Gradient Descent and Back Propogation
What is Gradient Descent?
Each layer in the neural network computes
> output = relu(dot(W, input) + b)
The updating of W and b is the learning of the network.
Training loop
- Draw a batch of training samples x and corresponding targets y.
- Run the network on x (a step called the forward pass) to obtain predictions y_pred.
- Compute the loss of the network on the batch, a measure of the mismatch between y_pred and y.
- Update all weights of the network in a way that slightly reduces the loss on this batch (a step called the backward pass)
Training loop
> y_pred = dot(W, x)
> loss_value = loss(y_pred, y)
Define
> loss_value = f(W)
take derivatives or what is called computing the gradient.
Update in the opposite direction of the gradient.
What is Stochastic Gradient Descent (SGD)?
Training loop based on random samples.
What is Stochastic Gradient Descent (SGD)?
- Draw a batch of training samples x and corresponding targets y. (mini-batches)
- Run the network on x to obtain predictions y_pred.
- Compute the loss of the network on the batch, a measure of the mismatch between y_pred and y.
- Compute the gradient of the loss with regard to the network’s parameters (a backward pass).
- Move the parameters a little in the opposite direction from the gradient, for example, \(W = W - (step * gradient)\).

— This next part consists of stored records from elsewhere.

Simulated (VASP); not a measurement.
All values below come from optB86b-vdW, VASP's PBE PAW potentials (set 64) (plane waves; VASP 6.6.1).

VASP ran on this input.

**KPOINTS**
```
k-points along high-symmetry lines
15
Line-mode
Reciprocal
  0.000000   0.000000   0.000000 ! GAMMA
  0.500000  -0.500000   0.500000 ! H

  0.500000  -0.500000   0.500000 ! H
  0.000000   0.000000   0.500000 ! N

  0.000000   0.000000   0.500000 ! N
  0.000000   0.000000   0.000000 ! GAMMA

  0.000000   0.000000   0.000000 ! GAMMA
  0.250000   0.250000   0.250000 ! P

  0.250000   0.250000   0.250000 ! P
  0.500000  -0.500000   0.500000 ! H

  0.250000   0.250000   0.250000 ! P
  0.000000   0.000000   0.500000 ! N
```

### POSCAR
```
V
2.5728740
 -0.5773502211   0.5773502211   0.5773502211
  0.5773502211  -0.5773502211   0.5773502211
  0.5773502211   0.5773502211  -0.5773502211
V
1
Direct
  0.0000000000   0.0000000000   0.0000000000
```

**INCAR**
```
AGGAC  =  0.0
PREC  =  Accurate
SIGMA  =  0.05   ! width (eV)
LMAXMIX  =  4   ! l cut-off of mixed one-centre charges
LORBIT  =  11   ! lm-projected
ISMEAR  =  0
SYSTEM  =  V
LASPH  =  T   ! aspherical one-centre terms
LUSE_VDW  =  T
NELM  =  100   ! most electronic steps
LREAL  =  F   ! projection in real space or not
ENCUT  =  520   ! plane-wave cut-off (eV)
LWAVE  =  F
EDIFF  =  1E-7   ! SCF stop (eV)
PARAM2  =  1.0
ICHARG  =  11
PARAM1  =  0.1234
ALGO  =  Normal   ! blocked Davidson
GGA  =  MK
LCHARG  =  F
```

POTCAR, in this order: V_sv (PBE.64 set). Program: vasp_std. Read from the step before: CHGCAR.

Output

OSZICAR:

What is Stochastic Gradient Descent (SGD)?
- Step 5: Thus reducing the loss on the batch a bit.
What is Back Propogation?
If the neural network had three layers
\[f(W1, W2, W3) = a(W1, b(W2, c(W3)))\]
then we can use the Chain Rule from Calculus to take derivatives.
Optimizer
The optimizer specifies the exact way in which the gradient of the loss will be used to update parameters.